8/10
While watching the left hand, what is the right up to?
12 May 2023
Warning: Spoilers
The Night of the 12th is not a horror film like I thought it might have been. It is a voyage of discovery, for the characters as well as the viewer. We get the tagline "It is said that every investigator has a crime that haunts them, a case that hurts him more than the others, without him necessarily knowing why. For Yohan that case is the murder of Clara." It suggests that the murder remains unsolved, but since it is delivered in the midst of the film those of us taking it in hold out hope for a resolution, for the crime to be solved.

There are very real characters in this movie smartly delivered by a well chosen cast. They show us real life. A woman is murdered by being burned to death, the masked killer choosing to throw a flammable liquid on the victim on a dark night- the 12th, then setting it and her ablaze. Our protagonist is a newly appointed chief detective investigating the case who initially finds no culprit despite a thorough investigation. We rejoin him and his fellow detectives three years later where a judge prompts him to pick up the case again just prior to the 3rd anniversary of the murder.

We are convinced the movie is abut the murder case, but when the end delivers no guilty party we are forced to recognize that all along the movie was about other themes. At one point our protagonist comes to the realization that there is something very wrong with the relationship between men and women. Later one of the new underling detectives, when asked about the motivation for her choice of police work shares that, as James Brown put it, 'it's a man's world'. That men do both most of the murdering, and the solving of murders.
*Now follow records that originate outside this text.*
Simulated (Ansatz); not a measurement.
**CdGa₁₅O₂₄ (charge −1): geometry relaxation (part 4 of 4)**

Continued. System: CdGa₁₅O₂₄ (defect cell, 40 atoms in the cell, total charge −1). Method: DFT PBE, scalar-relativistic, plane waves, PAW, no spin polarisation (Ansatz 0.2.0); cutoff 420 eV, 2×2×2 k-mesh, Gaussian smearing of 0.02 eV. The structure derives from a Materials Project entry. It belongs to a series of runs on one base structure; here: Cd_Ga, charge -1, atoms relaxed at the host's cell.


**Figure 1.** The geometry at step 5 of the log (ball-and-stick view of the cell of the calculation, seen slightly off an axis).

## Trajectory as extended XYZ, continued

This case that haunts our lead effects his daily actions and choices; it restrains him from moving on with his life in ways outside of the case. In one of the final scenes of the movie the new underling detective says she is unafraid of ghosts, and that while the dead remain among us they are the impetus for the good deeds we do. This brings great comfort to our lead man and allows him to move on from the constraints placed upon him by the unsolved mystery.

The murder case was only the setting for the real story, which was rising above these self-imposed psychological restraints, the flower our man finds among the dead weeds.